Does fast function forcing really have $\kappa$-Knaster property?

I agree with you; I think your antichain example shows that fast function forcing is not $\kappa$-c.c.

Since I am a little surprised to hear that there has been a mistake about this in the literature, I wonder whether they were talking about some modified version of the fast function forcing? For example, I believe that if one modifies the forcing to insist that $p(\gamma)<\gamma$, then I believe that one could run a $\Delta$-system argument and show that it has the $\kappa$-c.c. In this case, however, the generic function would not be so fast, and so the "fast function" moniker would no longer be apt.

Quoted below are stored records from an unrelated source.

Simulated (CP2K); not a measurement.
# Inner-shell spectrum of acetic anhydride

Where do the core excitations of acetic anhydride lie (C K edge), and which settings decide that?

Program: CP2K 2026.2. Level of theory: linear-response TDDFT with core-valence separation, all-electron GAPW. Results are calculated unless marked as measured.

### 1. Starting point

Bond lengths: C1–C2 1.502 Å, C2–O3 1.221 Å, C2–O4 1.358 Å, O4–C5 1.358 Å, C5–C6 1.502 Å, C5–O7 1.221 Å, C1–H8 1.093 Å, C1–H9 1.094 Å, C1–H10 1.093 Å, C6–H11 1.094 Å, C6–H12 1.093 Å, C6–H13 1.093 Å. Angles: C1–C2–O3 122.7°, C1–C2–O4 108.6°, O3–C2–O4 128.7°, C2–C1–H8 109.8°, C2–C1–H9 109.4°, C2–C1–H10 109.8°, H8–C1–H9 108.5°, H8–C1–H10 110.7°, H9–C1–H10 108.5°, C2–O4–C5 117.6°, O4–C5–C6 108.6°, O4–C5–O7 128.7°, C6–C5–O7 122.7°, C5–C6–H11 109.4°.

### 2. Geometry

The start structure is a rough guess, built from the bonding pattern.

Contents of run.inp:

Meanwhile, let me also mention that there are several different versions of fast function forcing mentioned in the literature. The definition you give is one that I also used in an early paper, but I came eventually to realize that it is not as good with factoring as the definition that requires the smallness property $|p\upharpoonright\lambda|<\lambda$ at every inaccessible cardinal $\lambda$, rather than just at $\lambda\in\text{dom}(p)$. I now always use this latter version of fast function forcing. The two forcing notions are different, because one could have a condition $p$ with $p\upharpoonright\lambda$ having domain unbounded in an inaccessible cardinal $\lambda$, provided only that $\lambda\notin\text{dom}(p)$. This can cause some irritating issues with factoring the forcing, and it is more natural to avoid it.

But for both these kinds of fast-function forcing, the same simple antichain that you mention shows it is not $\kappa$-c.c. Indeed, to my way of thinking, the main point of fast function forcing is to arrange that $j(f)(\kappa)$ can be anything you want up to $j(\kappa)$, and the conditions forcing these various values of course form a large antichain; so the lack of the $\kappa$-c.c. seems to be inherent in fast function forcing.

As for question 2, the answer is clearly yes, if you allow $h$ in $V[f]$, since the range of $f$ is unbounded in $\kappa$, and so you can just let $h(\alpha)$ be an ordinal $\beta$ for which $g(\alpha)<f(\beta)$. But do you want $h\in V$? In this case, the answer is negative, since one can take $g=f$ itself, and there there will be no $h\in V$ with $f(\alpha)<f(h(\alpha))$, since if a condition $p$ forced that $h$ worked, we could extend $p$ be specifying it at $\alpha$ and $h(\alpha)$ in such a way that violated the requirement.